Our new favorite word sounds like one of those quaint little island towns that dot the outer rim of the Puget Sound. Or a bluegrass band formed by a trio of ironic English lit majors.
Unfortunately, the true definition of ‘portmanteau’ is less charming than we’d prefer. It is, in a nutshell, used to describe a new word formed by the collision of two or more separate and distinct other words.
“Well, ‘slithy’ means ‘lithe and slimy’ and ‘mimsy’ is ‘flimsy and miserable’,” explained its originator, Lewis Carroll, in Through the Looking Glass. “You see it’s like a portmanteau—there are two meanings packed up into one word.”
Here are some well-known examples: Carjack. Brunch. Infomercial.
And here are a few of our favorites of late: Bromance. Affluenza. Glamping.
But we digress. The point is, there is a word for the linguistic blend of two previously independent words. And the example we really want to focus on is “newgrass.”
There was a time when bluegrass was a formulaic fiefdom ruled by tyrannical traditionalists. They’re cousins of those jazzheads who can’t handle fusion and electronic keyboards.
But then along came John Hartford and his groundbreaking album, Aereo-Plain, in 1971.
Hartford, a master multi-instrumentalist who had gained superstardom with his country-sounding single, “Gentle On My Mind” a few years back, was the type that lived to buck trends. In fact, it was at the height of his commercial success on the West Coast as a regular on several major TV variety shows that Hartford spontaneously opted moved to Nashville to re-engage with his musical aspirations.
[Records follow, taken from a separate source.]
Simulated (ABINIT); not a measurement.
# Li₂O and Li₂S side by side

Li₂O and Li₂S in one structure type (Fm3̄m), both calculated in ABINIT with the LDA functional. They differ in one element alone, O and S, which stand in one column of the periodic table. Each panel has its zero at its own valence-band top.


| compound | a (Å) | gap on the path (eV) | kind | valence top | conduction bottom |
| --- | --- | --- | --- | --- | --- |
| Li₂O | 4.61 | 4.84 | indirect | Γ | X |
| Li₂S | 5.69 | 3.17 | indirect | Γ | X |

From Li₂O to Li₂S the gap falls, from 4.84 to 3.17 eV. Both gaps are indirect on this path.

There, under the freedom afforded by his new label, Warner Bros, he created Aereo-Plain.
“(The album) was a forward-thinking and enduring album that three decades later still sounds fresh,” Andrew Dansby wrote in Rolling Stone’s 2001 obituary of Hartford. “It almost single-handedly birthed the new grass movement, a progressive strand of bluegrass, as well as inspired generations of jam-minded pickers.”
Along with “string wizards” Norman Blake, Vassar Clements and Tut Taylor, Hartford recorded the album in a series of extended live sessions comprised mostly of improvised jams. The result was a perfect blend of traditional bluegrass and the new, hippie spirit of the early 1970s.
Synonymous with “progressive bluegrass”, the newgrass style incorporated most elements of traditional bluegrass – acoustic stringed-instrument pickings, most significantly – but was more accepting of electronic sounds, rock ‘n’ roll covers and, of course, long hair and drugs.
“We’d sit around and smoke pot and play ‘Sally Goodin’ for an hour and a half,” recounted album producer David Bromberg. “That approach kind of became, after awhile, newgrass.”
Though it didn’t achieve commercial success at the time, Aereo-Plain launched a new career direction for Hartford – and still inspires your favorite modern bluegrass groups today as the genre’s first true “cult classic.”
Thanks to Mike, you’ll have a chance to hear it for yourself tomorrow on this week’s edition of Vinally Friday.
Also on the turntable this week:
• Recording a live album was not a new concept in and of itself, but the method by which Jackson Browne put together his highly successful Running on Empty was a bit innovative.
Instead of compiling tracks from shows on the road, Browne opted to produce works created and performed in hotel rooms, on the tour bus and backstage. The album, released in 1977 and certified platinum seven times over, is also unique in that it’s comprised entirely of music not previously released on a Browne record.
Craig will take us on the road with Browne and crew with the American singer/songwriter’s fifth record.
• Robert will follow up with a few tracks off perhaps Van Morrison‘s most celebrated album, 1970’s Moondance.
After leaving his rock group, Them, and struggling to sell copies of his debut solo record, Astral Weeks, Morrison set up camp at Woodstock with the intent of creating music not only true to his heart – but which would also catch a few dollars along the way.
The resulting album marked a transition away from his previous abstract folk and jazz styling into more radio-friendly rhythm and blues.
• And finally, Tommy will close us out with a few spins of Amos Lee‘s fourth studio release, Mission Bell.
The blues, rock and soul package debuted at No. 1 on the Billboard 200, but unfortunately that comes with an asterix: It also set a new record for the least amount of copies needed to reach the top spot (40,000).
Working as a teacher in Philly, Lee got his start on the professional music circuit at open mics. His big breakthrough came in 2004 when he was invited to open for Norah Jones. He would go on to open for several other big-time acts in subsequent years, including Bob Dylan, Elvis Costello, Dave Matthews band and Adele.
Mission Bell features guest appearances from Willie Nelson, Lucinda Williams and more.